We have been huge fans of Sara Winfield for the longest time, so you can imagine how excited we are to welcome her to the Jumbled Art Collective. We caught up with Sara just in time to welcome her first pieces to the store - which we just KNOW you're going to love!!!
How did your love of art start? "My love of art started from an early age, but presented more as intrigue about the world grew in general. I grew up on a farm and resources were limited - so I'd construct tops out of patchwork fabrics, make paper out of the blossom and leaves in the garden and paint with ground up rocks from the creek.
I wasn't always a painter, and its certainly not a career I would've ever thought I would end up in. I was encouraged academically at school, and it wasn't until my final year of study that I realised a creative career would be possible. I explored fashion and swimwear for a while, but I find it didn't fully acknowledge my curiosities about the world. I don't find the process of creating difficult at all as the possibilities for creation are infinite. I will say though, I am a typical 'creative' in that I'm highly sensitive and emotional; which means productivity ebs and flows according to how I feel. I battle with the dark and much as I thrive in the light, and I'm attracted to the very things that will essentially fuel or destroy my work."

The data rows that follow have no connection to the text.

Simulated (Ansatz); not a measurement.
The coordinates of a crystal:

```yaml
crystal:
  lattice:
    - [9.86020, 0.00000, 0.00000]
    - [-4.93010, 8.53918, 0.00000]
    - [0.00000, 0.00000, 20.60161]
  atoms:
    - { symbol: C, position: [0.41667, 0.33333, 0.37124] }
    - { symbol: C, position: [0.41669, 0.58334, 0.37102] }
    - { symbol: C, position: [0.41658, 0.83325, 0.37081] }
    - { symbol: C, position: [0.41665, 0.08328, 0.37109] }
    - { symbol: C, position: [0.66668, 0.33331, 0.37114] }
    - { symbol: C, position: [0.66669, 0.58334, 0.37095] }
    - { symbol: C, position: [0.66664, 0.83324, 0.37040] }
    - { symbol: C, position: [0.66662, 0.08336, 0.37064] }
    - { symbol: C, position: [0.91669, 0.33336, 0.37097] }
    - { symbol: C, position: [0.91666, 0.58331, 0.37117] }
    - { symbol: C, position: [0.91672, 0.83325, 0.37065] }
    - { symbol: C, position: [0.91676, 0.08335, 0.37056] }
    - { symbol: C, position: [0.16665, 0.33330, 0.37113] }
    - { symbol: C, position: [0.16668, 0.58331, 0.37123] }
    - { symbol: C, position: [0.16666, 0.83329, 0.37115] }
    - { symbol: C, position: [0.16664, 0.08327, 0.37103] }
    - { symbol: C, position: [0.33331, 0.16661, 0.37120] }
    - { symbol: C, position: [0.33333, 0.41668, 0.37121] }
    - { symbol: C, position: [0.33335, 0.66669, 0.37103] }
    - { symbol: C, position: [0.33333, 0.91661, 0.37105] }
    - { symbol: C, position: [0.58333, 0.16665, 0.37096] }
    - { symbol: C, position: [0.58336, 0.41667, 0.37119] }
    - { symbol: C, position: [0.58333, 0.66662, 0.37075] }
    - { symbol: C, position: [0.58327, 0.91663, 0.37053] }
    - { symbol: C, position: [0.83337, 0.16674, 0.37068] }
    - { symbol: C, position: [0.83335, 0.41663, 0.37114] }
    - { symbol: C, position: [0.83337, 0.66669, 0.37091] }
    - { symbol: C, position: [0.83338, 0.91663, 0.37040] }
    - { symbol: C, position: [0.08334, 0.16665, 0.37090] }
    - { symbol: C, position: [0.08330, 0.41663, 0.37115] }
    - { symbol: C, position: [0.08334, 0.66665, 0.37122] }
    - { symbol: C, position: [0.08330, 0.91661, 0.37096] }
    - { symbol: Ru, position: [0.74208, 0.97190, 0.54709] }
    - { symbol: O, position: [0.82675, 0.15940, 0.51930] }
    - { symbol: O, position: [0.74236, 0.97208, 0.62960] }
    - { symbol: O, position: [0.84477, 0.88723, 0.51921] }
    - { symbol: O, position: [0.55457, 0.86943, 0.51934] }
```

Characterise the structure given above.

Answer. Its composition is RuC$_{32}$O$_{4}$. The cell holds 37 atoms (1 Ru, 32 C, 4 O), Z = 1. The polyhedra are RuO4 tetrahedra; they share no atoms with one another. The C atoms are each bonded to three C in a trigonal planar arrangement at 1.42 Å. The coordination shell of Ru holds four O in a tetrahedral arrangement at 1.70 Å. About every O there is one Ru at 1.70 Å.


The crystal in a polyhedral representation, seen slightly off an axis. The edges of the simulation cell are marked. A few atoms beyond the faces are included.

How are you feeling to be joining the Jumbled Art Collective? "I am extremely excited and flattered - it's very reassuring to know that my work is supported by a like-minded business. To be included in the Jumbled Art Collective with my newer style of work encourages me to keep painting and persisting with the creative process, and reassures me I'm on the right path. So far, I have been warmed by Jumbled's enthusiasm and generosity in supporting a young young like myself."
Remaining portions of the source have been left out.